Configuring database users

To create a new database user account:

CREATE USER weg PASSWORD 'LZn2DCajcNHpGR3ZXWHD';

In addition to creating the user, this also creates a schema with the same name as the user which can be used as a workspace.

We recommend user names of 3 to 8 characters in length.

To give the user access to all tables generated from a data source (including tables not yet created):

AUTHORIZE SELECT ON ALL TABLES IN DATA SOURCE sensor TO weg;
Note

AUTHORIZE currently requires restarting the server before it will take effect.

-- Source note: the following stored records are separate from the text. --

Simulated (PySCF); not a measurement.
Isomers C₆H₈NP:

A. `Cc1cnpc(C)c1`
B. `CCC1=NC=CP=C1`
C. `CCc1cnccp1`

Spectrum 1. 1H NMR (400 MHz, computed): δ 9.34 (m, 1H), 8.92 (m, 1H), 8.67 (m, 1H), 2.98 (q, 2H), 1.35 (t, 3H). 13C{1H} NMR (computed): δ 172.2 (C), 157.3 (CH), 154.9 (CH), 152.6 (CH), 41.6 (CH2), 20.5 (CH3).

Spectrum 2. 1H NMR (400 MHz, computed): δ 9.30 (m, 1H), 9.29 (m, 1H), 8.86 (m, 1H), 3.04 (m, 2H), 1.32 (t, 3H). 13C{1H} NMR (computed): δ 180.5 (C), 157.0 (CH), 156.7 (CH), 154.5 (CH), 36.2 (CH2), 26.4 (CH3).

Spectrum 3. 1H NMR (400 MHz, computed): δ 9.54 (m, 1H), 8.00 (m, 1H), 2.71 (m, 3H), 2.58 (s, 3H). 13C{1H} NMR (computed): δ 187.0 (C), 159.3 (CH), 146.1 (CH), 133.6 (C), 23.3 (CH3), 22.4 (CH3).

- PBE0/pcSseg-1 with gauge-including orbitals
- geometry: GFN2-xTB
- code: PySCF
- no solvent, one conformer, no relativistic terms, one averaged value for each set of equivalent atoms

Administrative database changes

It is possible to make administrative-level changes directly in the underlying PostgreSQL database, such as providing additional tables for users. However, the following guidelines should be followed strictly to avoid disrupting the operation of Metadb:

  1. No changes should be made to any database objects created by Metadb. If it should become necessary to make changes to the database objects at the request of the Metadb maintainers, the server should be stopped first to prevent it from operating with an out-of-date cache. If changes are made to the database objects inadvertently, the server should be stopped as soon as possible and not started until the changes have been reversed.

  2. Changes generally should be made while logged in as a new database user (not a superuser) that is created specifically for that purpose.

  3. Any new database objects should be created in a new schema that will not coincide with a schema that may be created by Metadb. This can be ensured by always setting addschemaprefix in data source configurations and avoiding names with those prefixes when creating a new schema.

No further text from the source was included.